Cars and trucks were a novelty at first, showing up in small clusters here and there.
Then their numbers grew, they were faster than horses and became more reliable as
time went on. Naturally, wagon builders, blacksmiths and veterinarians decried the
lack of work, and warned that massive unemployment among their ranks would
undoubtedly follow.
Does this sound familiar? Remember, all the workers who made radio and television
tubes lost their jobs over time when electronic devices were developed. What’s
more, all the persons who built carburettors were displaced when fuel injection
became the norm in the automotive world more recently. You can surely think of
other examples; this is what we consider progress. However, life will always go on
and get even better than before, for all those who have been affected. The
population keeps increasing, and so will the number of available jobs. Jobs will
differ, but they will be created as technology changes.
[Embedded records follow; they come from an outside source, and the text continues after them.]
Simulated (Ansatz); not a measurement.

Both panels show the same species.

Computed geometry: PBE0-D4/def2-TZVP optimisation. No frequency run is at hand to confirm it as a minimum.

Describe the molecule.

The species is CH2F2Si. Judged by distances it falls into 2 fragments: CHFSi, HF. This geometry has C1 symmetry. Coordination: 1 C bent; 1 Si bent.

And many of the men and women working in the oil fields now, will become
unemployed during the next generation, when the hydrogen economy takes hold.
But who produces hydrogen? Education has, and will continue to ready us for the
next step. And Mother Nature will provide us with another resource when the old
one diminishes.
Now, let’s catch up with fuel cell and hydrogen history.
As we know, one third of all automobiles in the first quarter of the twentieth century
were battery powered electric vehicles (EV). The ‘gas battery’, now known as the
fuel cell, had been invented, or more appropriately, discovered, a long time ago.
However, not all the pieces of a puzzle do fit together all of the time. Collectively,
humans are not really that smart, after all.
Sir William Robert Grove’s ‘innovation’ of the “gas voltaic battery” in 1839 produced
proof that electricity could be generated with hydrogen and oxygen. But when EVs
were relatively plentiful during the first two decades of the twentieth century and
well into the 1920s, nobody in the growing automobile industry seemed to remember
this. Porsche and other automotive pioneers produced and sold hybrid electric
vehicles (HEV) during the early years, but seemingly, nobody saw the potential of
Grove’s gadget for electric vehicles.
Grove’s invention was left to linger as just another scientific curiosity, because Volt
and Ampere meters to perform useful measurements were non-existent. Only now
and then, a scientist would come across the idea, and carry on where Grove’s
experiments had left off.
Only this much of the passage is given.